By Yadarisa Shabong
(Reuters) - British Boeing (NYSE:BA) supplier Senior (L:SNR) expects sales and margins across its divisions to shrink in 2020, weighed down by the halt in production of 737 MAX jets and by weaker demand from its clients in the car and oil and gas industries.
The company as promised in January beat market expectations for profit in 2019 but still saw a 9% fall in its adjusted bottom line and a more than halving of pre-tax profits.
It raised its dividend by 1 percent and said it was taking firm action to restructure its business and ensure it returned to growth in 2021.
Boeing's decision in December to suspend production of its 737 MAX jets led Senior last month to warn of a 20% fall this year in revenue at the aerospace divisions which bring in the lion's share of its revenues.
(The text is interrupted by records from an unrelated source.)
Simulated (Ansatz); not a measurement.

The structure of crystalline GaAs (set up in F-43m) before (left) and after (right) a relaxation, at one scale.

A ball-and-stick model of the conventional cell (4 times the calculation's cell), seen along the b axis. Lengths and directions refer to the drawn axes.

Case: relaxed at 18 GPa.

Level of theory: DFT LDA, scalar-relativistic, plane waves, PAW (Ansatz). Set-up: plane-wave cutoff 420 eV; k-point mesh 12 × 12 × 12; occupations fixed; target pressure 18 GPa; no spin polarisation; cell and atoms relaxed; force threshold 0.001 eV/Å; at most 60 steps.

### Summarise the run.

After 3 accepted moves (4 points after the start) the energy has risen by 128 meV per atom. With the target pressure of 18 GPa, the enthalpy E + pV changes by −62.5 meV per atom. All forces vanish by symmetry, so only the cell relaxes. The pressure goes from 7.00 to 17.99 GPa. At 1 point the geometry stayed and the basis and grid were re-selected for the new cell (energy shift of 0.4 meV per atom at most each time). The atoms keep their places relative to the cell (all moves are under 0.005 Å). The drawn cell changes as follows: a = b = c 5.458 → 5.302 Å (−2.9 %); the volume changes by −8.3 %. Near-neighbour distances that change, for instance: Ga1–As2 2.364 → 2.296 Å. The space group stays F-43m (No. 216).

Those woes have been compounded by economic forecasts that suggest end markets at its flexonics division, which makes parts for a range of industrial sectors, will continue to decline in 2020, prompting it to warn that revenue at the smaller division would also be lower in 2020.
"It is clear that our performance in 2020 will continue to be affected by the 737 MAX situation and the company is taking all necessary actions to mitigate the impact," Chief Executive Officer David Squires said.
Senior's aerospace unit makes MAX parts including airframes and engine build-up tubes directly for Boeing, while also supplying parts to other manufacturers involved with the MAX programme.
The company said the anticipated decline in sales across its divisions this year would be mitigated by savings from the restructuring, initial details of which it announced last November.
Adjusted pretax profit for the year ended Dec.31 fell 9% to £78.5 million. Analysts on average estimated pretax profit of £72.97 million for 2019, according to Refinitiv IBES data.